Nearly all of the best-performing algorithms are covered in waves upon waves of nearly incomprehensible math. I heavily doubt that anybody without an extremely rigorous math background could even begin to understand the proofs/mathematical explanations behind the original LSTM paper.
Nobody actually understands why some ‘exotic’ architectures really work. I dare somebody to comment an intuitive explanation for why Inception Modules work well. Nearly every weird architecture is based on ridiculous amounts of trial-and-error that only barely, barely, make sense in retrospect.

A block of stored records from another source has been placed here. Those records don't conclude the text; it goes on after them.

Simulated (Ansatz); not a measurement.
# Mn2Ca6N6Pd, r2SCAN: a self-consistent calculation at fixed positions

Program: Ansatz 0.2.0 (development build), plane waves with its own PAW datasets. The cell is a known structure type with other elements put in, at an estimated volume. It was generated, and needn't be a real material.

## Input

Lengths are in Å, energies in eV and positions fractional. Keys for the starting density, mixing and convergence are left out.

Are these two necessarily bad things?
Of course not! Increasing exploration/rigor into material that goes behind human intuition is just the eventual side-effect of a fields expansion, and, if anything, marks the sign of even more exciting developments. Those who study math/physics understand this quite well.
But is ML as exciting anymore?
Personally, not for me. I loved being able to code the authors algorithm entirely from scratch without having to delve into online math lectures, and I loved being able to read a paper and knowing that, if I spent enough time, my feeble human brain would be able to comprehend it fully. Neither of those two things for me, at least for me, are reasonably possible.
But is it worth leaving the field? Nah. ML is rapidly changing, and what you used to love about the field may suddenly come back into fashion. – Abhishaike Mahajan
Answer #2
The deep learning hype is misleading, in that people tend to believe that deep learning is the be-all and end-all of machine learning. Deep learning is solving some important problems, and because deep learning methods just came back into limelight, people are trying to attack all the low-hanging fruit with it, which is giving these methods a lot of attention. But this does not mean that the other ML algorithms have fallen out of favor. Let me draw a comparison between SVM and neural networks.
Now, there are some obvious limitations of NNs compared to SVMs:
Data-hungry: To train NNs, you need massive amounts of data. What do you do when you have very little data? Here is a standard set of benchmark datasets: UCI Machine Learning Repository: Data Sets. Pick any dataset from this set with fewer than 1000 training examples, and try training a NN that beats SVM on that data by a large margin. This is by far the most important point in my opinion.
Huge computational resource requirement: You can’t do much with NNs unless you have GPUs. On the other hand, you can train SVMs on personal machines without GPUs.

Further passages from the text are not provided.